At a December 2008 auction, DeChristopher bid up the prices on some parcels and won $1.8 million in leases with no intention of paying to protest sales of federally owned resources in Utah.

In March, a federal jury deliberated nearly five hours before convicting him of making false representations. DeChristopher was sentenced on July 26.

His attorneys are appealing the conviction, arguing the judge violated DeChristopher's constitutional right to defend himself.

"By thwarting the auction, he was trying to stop [federal government employees] from breaking the law and to stop the harms flowing from the illegal auction," the appeal states.

But the judge's pretrial ruling prevented DeChristopher from using this "necessity" argument to defend himself.
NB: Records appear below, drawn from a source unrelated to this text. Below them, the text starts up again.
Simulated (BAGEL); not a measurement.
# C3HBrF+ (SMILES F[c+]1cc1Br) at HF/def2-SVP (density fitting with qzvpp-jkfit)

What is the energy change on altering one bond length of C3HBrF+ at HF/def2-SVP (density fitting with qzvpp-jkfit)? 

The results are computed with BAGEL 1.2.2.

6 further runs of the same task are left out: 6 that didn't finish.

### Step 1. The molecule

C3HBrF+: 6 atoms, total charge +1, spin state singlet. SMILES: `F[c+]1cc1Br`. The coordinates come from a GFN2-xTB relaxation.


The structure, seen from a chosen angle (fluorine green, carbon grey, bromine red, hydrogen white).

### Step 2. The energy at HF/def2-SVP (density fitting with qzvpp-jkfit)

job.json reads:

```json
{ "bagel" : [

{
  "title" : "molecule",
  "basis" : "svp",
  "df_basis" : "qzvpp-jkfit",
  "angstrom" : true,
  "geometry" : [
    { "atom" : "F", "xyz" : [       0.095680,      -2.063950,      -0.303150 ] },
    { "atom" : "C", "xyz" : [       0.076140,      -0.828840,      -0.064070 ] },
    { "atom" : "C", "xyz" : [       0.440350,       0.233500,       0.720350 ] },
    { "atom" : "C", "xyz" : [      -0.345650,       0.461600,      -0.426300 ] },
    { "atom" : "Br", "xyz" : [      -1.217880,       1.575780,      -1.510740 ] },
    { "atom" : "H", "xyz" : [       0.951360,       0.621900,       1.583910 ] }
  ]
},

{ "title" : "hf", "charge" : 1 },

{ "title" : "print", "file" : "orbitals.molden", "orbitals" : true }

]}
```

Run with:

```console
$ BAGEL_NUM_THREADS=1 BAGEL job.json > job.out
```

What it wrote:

His attorneys argue that had he been allowed to use this defense during trial, DeChristopher would have shown that auction employees were violating the law designed to bring integrity to the process of leasing public lands.

Defense attorneys were barred by the judge from questioning the auction's legality by presenting allegations that former President George W. Bush's administration rushed environmental reviews. Also they were not allowed to explain in court that DeChristopher's environmental convictions and fears of a climate crisis motivated his actions.

Not being allowed to bring up that evidence meant "jurors were left to deliberate with significantly misleading and distorted evidence to the effect that in interfering with the auction, DeChristopher had seriously harmed them and other taxpayers for no ostensible reason," states the appeal filed Friday.

The appeal states that the evidence DeChristopher sought to present "was essential because it would have corrected the distorted picture jurors were otherwise left with."

At the auction in 2008, DeChristopher had signed a form that explained possible criminal sanctions for bad-faith bidding, and a BLM employee gave him a placard designating him as bidder No. 70. The defense argued that he signed in as a bidder only because he thought he would otherwise be barred from attendance and that, at that point, he had no criminal intent.

Only later, he and his attorneys said, was he moved to jack up the prices and take 14 leases off the market by bidding.

In previous auctions, others didn't honor bids on federal leases but were never prosecuted, DeChristopher's defense attorneys write in the appeal. They argue that DeChristopher was singled out for prosecution because he publicly discussed actions and motivations "after his alleged offenses."